DRYING OF APRICOTS[edit]

The main traded apricot product is dried apricot. Dried apricots are a good source of vitamin A, iron and sugar, and where they are in abundance, their processing can provide valuable income-generating opportunities. The methods of drying apricots vary from simple sun drying through solar drying[1] to large-scale artificial dryers. The traditional sun drying of apricots involves destoning the fruit and placing it on flat rocks for approximately six to nine days. This produces a dried fruit with an uneven dark brown colour and a tough, texture.

Sulphur dioxide is normally added to the fruit as a preservative and to give the dried product a brighter orange colour. Sulphur fumigation is a hygienic, low-cost preservation technique, that maintains colour of the food. There is a small but growing market for apricots that have not had sulphur dioxide added, in 'health food shops' in Europe and the United States of America.

To produce a high quality dried apricot product the following recommendations need to be followed:


Harvesting[edit]

Traditionally, apricots are harvested by shaking branches and letting fruit fall to the ground. The fruit is then either eaten fresh, sun-dried or heaped in fields prior to pit removal. This practice, common in many countries, of shaking the trees and letting the fruit fall to the ground, results in damaged, bruised and dirty fruit. A high quality dried apricot cannot be produced from a poor quality apricot so this method of harvesting should be discouraged. In order to reduce damage, fruit can collected in outspread sheets held above ground level.

The apricots should be picked by hand and placed carefully in a harvesting basket. The harvesting basket and the hands of the harvester should be clean.

For the best quality dried product the apricots should be picked when they are 'eating ripe' (firm and sweet) rather than 'juicy ripe' (soft and sweet).


Preparation[edit]

Damaged and bruised fruits have to be rejected as they produce low quality dried apricots. Under-ripe apricots have to be rejected as these produce a bland colourless product and do not absorb sufficient sulphur dioxide during sulphuring. Over-ripe apricots should be rejected as they absorb too much sulphur dioxide.


The apricots should be washed in clean water. If dried apricot halves are being produced, the apricots should be split into two and the kernels removed. The pits (or stones) are removed by running water through baskets full of the fruit and separating the flesh from the stone with either hands or feet. The pits are then cracked to obtain the kernel. The two halves should be separated. This produces a more attractive product than when the two halves are left connected. Their kernels can be either consumed or converted into cooking oil. Bitter pitted fruit can be fed to animals.

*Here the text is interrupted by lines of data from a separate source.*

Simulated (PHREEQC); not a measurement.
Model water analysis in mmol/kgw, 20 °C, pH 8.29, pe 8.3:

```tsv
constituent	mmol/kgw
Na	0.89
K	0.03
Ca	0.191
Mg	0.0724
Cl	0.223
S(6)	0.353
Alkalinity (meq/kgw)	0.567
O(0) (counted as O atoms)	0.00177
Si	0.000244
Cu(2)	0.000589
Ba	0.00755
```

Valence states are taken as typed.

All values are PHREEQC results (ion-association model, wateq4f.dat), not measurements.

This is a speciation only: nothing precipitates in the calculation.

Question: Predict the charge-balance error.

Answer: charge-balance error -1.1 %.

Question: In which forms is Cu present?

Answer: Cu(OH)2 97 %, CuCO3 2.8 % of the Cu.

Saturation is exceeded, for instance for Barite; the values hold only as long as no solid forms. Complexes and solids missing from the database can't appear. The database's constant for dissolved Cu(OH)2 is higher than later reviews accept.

Figure 1: Collecting apricots





Sulphuring[edit]

Sulphur dioxide will prevent browning of the apricots. The sulphur dioxide can either be added by dipping the apricots in a solution of sodium metabisulphite (sulphiting) or by placing the fruit in a chamber in which sulphur is burnt (sulphuring). Adding sodium metabisulphite can help to preserve the colour, although there are strict limits to the amount to add. Many people prefer the taste of fruits that are not treated with this preservative. The colour can be regulated without the addition of chemical preservatives. Sulphuring is the better solution because in sulphiting, there is often an uneven penetration of sulphur dioxide, the fruit is made wet which increases the amount of drying needed and some soluble nutrients are lost.


The apricots need to be placed in a chamber in which sulphur is burnt for 2-3 hours. Figures 2 and 3 show traditional sulphuring chambers.

Figure 4 shows a chamber used by the Aga Khan Rural Support Programme in North Pakistan. 2-4g of sulphur is needed for each kg of fresh apricot. Care needs to be taken during the sulphuring to prevent sulphur dioxide from escaping from the chamber as it will cause breathing difficulties if inhaled.


Drying[edit]

Sun drying produces a dried apricot with a more desirable colour than artificial drying. Solar drying can be used to reduce dust and dirt contamination. If the harvest coincides with the rainy season, an artificial drier may be essential.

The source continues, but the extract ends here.